But whatever the title, the gentlemen occupying these posts have almost the same set of responsibilities: focus on how to keep the skills of the corporation's work force at a high level and take the lead in managing change.
Also it's up to them to gather unbiased intelligence on emerging threats and opportunities and get ahead of the curve in understanding the business.
One of the major tasks they seek to achieve is to spread expertise and insight throughout the company rather than leaving it isolated in pockets of brilliance. They don't seem to mind who takes the credit for any successes, as long as the success is visible.
What makes their task formidable is that they don't belong to the set corporate hierarchy and, hence, run the risk of treading on too many toes. The ambiguities of a new and ill-defined corporate role can often make these people potentially vulnerable and they have to depend heavily on the CEO's support.

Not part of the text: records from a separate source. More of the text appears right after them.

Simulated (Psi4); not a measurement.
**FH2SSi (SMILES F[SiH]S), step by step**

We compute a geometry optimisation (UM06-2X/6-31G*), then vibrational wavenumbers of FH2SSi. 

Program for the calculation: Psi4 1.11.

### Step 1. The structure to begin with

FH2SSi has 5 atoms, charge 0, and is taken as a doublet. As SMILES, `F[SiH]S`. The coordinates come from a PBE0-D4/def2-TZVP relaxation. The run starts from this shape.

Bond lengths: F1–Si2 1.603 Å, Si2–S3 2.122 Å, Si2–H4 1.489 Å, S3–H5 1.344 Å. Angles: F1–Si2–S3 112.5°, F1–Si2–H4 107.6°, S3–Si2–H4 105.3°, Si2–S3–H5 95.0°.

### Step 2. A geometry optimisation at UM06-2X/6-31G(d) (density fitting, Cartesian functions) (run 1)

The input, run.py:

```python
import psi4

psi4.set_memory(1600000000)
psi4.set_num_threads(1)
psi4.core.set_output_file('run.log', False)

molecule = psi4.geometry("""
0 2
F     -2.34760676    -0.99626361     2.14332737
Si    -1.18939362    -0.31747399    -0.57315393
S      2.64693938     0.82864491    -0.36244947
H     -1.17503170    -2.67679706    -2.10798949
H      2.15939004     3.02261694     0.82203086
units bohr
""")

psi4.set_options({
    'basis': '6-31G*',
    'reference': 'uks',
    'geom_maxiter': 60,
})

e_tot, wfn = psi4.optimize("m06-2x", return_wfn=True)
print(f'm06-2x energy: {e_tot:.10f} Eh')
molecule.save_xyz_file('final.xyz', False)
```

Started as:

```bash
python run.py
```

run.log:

HR experts say the track record shows this is somewhat true. At the height of the dot-com craze, more than 25 per cent of Fortune 500 companies had chief knowledge officers. After the collapse, less than 15 per cent companies retained these posts.
So the task of these people -- a HR expert calls them the knowledge champions of an organisation -- is huge, no doubt. But companies like Whirlpool [Get Quote], for instance, have shown this is eminently achievable.
Whirlpool's chief learning officer, for instance, has helped create 350 "innovation mentors" around the world who encourage employees to exploit new ideas. Whirlpool attributes the birth of several successful product lines to this innovation network.
The need for such "innovation network" is something that prompted TCS to appoint a chief transformation officer.
P S Vishwanathan, the man occupying the post, feels his job doesn't require him to launch any transitory measures like special knowledge management initiatives because the goal is to achieve embedded knowledge capabilities.
To get an idea of the change in mindset, consider this: TCS was initially conceived merely to serve the Tata group's software needs and the impression was it's a sleeping giant -- less agile than its smaller, more market-savvy, and publicly listed rivals.
From the start, the group was not convinced about going to market. In 2000, TCS's former CEO F C Kohli was quoted as saying that if the company went public, the employees would be talking only about share values since morning.
Keeping this in mind, the challenges before the company were many: changing the mindset of its people who are now working for a listed company instead of a division of Tata Sons. The organisation which has 800,000 shareholders and operations in 55 countries is another challenge.
For Vishwanathan, another key challenge was to make people think global and deliver local. He has a point. For, all over the world internal corporate structures are already mutating beyond recognition as businesses explore entirely new modes of association and interaction.
The ability to think global and deliver local, which Viswanathan talks about, requires the change manager to adopt a "fishnet" model. Reason: The fishnet is flexible; it can form and re-form. It rearranges itself quickly while retaining its inherent strength.
But the opinion in corporate India still seems to be that the rank-and-file in an organisation would rather leave things as they are and the main reason for this status quo bias is people's strong desire to hang on to what they own; the very fact of owning something makes it more valuable to the owner.
McKinsey tested the effect with coffee mugs imprinted with the Cornell University logo. Students given one of them would not part with it for less than $5.25 on average, but students without a mug wouldn't pay more than $2.75 to acquire it. The gap implies an incremental value of $2.50 from owning the mug.
The more important reason is that most CEOs are still trapped in an incrementalist mindset that change can come only in degrees and lack the energy of their own convictions to change.